The volcano-island-lake-island-lake-island or Taal Volcano as it's really name is was pretty rad too. Thanks to my sister’s extensive research we decided not to take the sad-looking-underfed donkeys up the mountain but instead use the legs that have been given to us instead. What a good decision! As I ascended the mountain that was almost ruined with huge ruts walked in from the "horses" and seeing the fat tourists bump down 70 degree slopes I was so happy to be on my feet without a guide whipping the tiny pony to go faster and faster down a precarious slope. The hike was beautiful and hot and sweaty and after a while I saw some smoke billowing out in the distance. Wondering why people would be making a fire on this hot day we came closer only to smell a rather unpleasant smell. “Ah yes”, my mom reminded us “we ARE on a volcano” and the smoke was the sulphur coming out and the rock was hot hot hot to touch. It was y first hike on an active volcano- WOOP!

The top of the volcano was gorgeous and there they had t-shirts, drinks and what not to sell and a peculiar amount of Philippinos renting out golf clubs per the golf ball so one could hit the golf ball off the top of the volcano and try to hit the tiny “island” (more like a large rock) in the middle. We convinced my dad it was his duty to hit the golf all off the top of the volcano (though I wasn’t sure about how environmentally friendly the whole thing was). I don’t think he got the golf ball too far but the Philipino lied to us about how far it went (well maybe she was just being encouraging) and we continued down the mountain to a ridiculously exquisite fish-vegetabley dinner cooked by miscellaneous family member number 7. 

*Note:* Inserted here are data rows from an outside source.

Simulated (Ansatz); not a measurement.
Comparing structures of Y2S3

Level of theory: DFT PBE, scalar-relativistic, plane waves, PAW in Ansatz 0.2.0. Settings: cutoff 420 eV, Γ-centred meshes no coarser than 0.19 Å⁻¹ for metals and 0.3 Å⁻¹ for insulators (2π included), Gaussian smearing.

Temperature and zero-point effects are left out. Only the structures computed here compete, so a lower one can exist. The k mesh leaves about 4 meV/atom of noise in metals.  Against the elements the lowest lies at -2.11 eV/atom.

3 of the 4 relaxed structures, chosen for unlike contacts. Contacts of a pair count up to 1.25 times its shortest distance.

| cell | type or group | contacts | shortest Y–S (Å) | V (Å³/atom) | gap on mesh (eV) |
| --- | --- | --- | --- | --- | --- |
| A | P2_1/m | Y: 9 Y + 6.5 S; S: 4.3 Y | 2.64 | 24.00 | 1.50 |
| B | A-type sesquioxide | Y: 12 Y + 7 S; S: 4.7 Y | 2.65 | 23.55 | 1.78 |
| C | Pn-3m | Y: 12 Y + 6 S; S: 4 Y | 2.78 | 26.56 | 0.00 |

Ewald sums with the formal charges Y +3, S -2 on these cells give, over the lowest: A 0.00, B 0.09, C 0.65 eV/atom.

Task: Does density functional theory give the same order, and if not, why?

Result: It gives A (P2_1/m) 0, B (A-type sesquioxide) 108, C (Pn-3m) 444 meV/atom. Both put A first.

We were sad to leave the happy haven of cheap accommodation, family minded Philipinos and rickety streets with no foreigners but I needed to see some colourful fish underwater. So we set forth (lugging all of their millions of bags in crowded low ceilinged Jeepnies) to Anilao which is supposed to be one of the best diving places on the island of Luzon. After some rather mad cajoling for accommodation we ended up with another hospitable Phillipino at a diving place. Now we were comfortably there next to the ocean with our snorkeling boat ride organized for the following day, we needed food. My mother and I and the hospitable Phillipino then got onto a trike which is a motorbike attached to a sidecar (my mother in the side car and me on the back of the motorbike) and got a ride into town where we spent small amounts of money on tons of vegetables and fish for the following day.  


So the next day dawned beautifully and we got on this fast boat and jumped into clear waters filled with colourful colourful fish! Wow I have never seen such things, so any different colours swimming in and out and around wherever you are, I dived and swam and exalted in the warm waters and the things my eyes could see with the luminous rocks and squishy anemones stretching far and wide. Lunch came upon us and we went to this special beach to cook lunch. We waited for our guides to cook us lunch (such spoiled tourists) played charades when the rain decided to come bucketing (and I mean BUCKETING) down all around us. Strangely enough it was a game my parents hadn’t played much before and was a good time waster until all the yummy yummy food came out. Also the beach was absolutely strewn with the most vivid dried corals and we searched for the most intricate ones to take home )probably illegal but no one was stopping us). We decided that although snorkeling was an under-water activity, being on a wet cold boat afterwards wasn’t exactly the vibe so we sped back to our resort singing pirate songs to ward off the unpleasantness of rain pelting into our eyes.  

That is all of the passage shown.